From: davidsen@ariel.crd.GE.COM (william E Davidsen) Subject: Re: Device names (was Re: ttys2 not responding) Date: 22 Jul 1992 14:37:05 GMT
In article <711742044.F00069@remote.halcyon.com>, Rob.Levin@f217.n3802.z1.fidonet.org (Rob Levin) writes:
|> Could you be more specific on the BSD convention for hard disk naming?
|> And for partitions, if such a thing exists in the vanilla BSD
|> environment?
Let me try to explain several ways in which disks are named, all of
which seem to me to be better than the way it's currently done in linux.
Many BSD systems call their drives hd#P (where # is the drive # and P
is the partition). Many have conventions that partition c is the whole
disk. SCO uses the drive number and partition number (rather than
letter), reserving the letters for a=all and d=dos (as I recall).
Some systems include the controller number on the id, like V.4, where
a device might be c0d0s3 (controller 0, device 0, slice 3).
What I think might improve the information content of names is to
include the controller and device number as digits, then the partitions
as lower case characters, reserving the character A of the whole (ALL)
disk. This would give hd00a, hd00b, etc, hd00A the whole disk, hd01a the
2nd disk, etc. hd10a would be the 2nd controller, drive 0. I think
that's important in the near term, because there are a lot of smaller
drives becoming available and people need a 2nd controller to run more
than 2 drives.
Since I'm probably going to get flamed for this anyway, I think the
SCO floppy naming conventions are useful, if somewhat verbose. They're
easy to remember because they contain tpi, spt, etc. fd096ds15 is device
0, 96 tpi (HD), double sided, 15 spt. The raw (character) device has an
'r' added to the front of the device name.

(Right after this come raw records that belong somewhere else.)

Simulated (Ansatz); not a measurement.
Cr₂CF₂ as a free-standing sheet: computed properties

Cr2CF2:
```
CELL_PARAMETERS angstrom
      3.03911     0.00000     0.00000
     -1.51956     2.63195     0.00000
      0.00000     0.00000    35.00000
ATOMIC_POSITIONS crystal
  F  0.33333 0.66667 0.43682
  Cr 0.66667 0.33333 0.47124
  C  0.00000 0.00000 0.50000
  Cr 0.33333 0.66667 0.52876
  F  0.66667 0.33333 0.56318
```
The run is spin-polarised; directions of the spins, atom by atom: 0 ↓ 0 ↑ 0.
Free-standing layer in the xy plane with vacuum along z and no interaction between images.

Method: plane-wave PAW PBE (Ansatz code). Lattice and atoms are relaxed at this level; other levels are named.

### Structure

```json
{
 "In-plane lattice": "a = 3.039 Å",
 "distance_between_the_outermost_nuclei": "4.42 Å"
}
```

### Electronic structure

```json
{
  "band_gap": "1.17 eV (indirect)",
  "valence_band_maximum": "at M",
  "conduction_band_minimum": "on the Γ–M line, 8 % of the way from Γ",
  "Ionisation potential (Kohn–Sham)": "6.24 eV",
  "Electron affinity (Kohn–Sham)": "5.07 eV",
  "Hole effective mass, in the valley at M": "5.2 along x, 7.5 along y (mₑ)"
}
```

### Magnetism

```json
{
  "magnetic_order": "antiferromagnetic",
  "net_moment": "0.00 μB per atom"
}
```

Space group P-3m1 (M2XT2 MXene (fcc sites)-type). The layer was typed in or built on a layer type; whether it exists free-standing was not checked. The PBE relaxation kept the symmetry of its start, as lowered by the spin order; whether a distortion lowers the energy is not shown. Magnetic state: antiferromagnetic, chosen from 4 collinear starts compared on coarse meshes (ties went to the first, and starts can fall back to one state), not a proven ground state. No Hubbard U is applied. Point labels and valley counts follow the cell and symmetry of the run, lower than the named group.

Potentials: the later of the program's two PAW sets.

While that's not optimal for linux (no one runs linux on single sided
disks, do they?), I think the names in use now may have less than optimal
information, and could be improved. I leave it to someone else to pick
names which reflext the mimits of the existing device drivers.
--
bill davidsen, GE Corp. R&D Center; Box 8; Schenectady NY 12345
It never ceases to amaze me that otherwise rational people, able to
understand calculus, compound interest, and the income tax form, can
continue to believe that poker is a game of chance.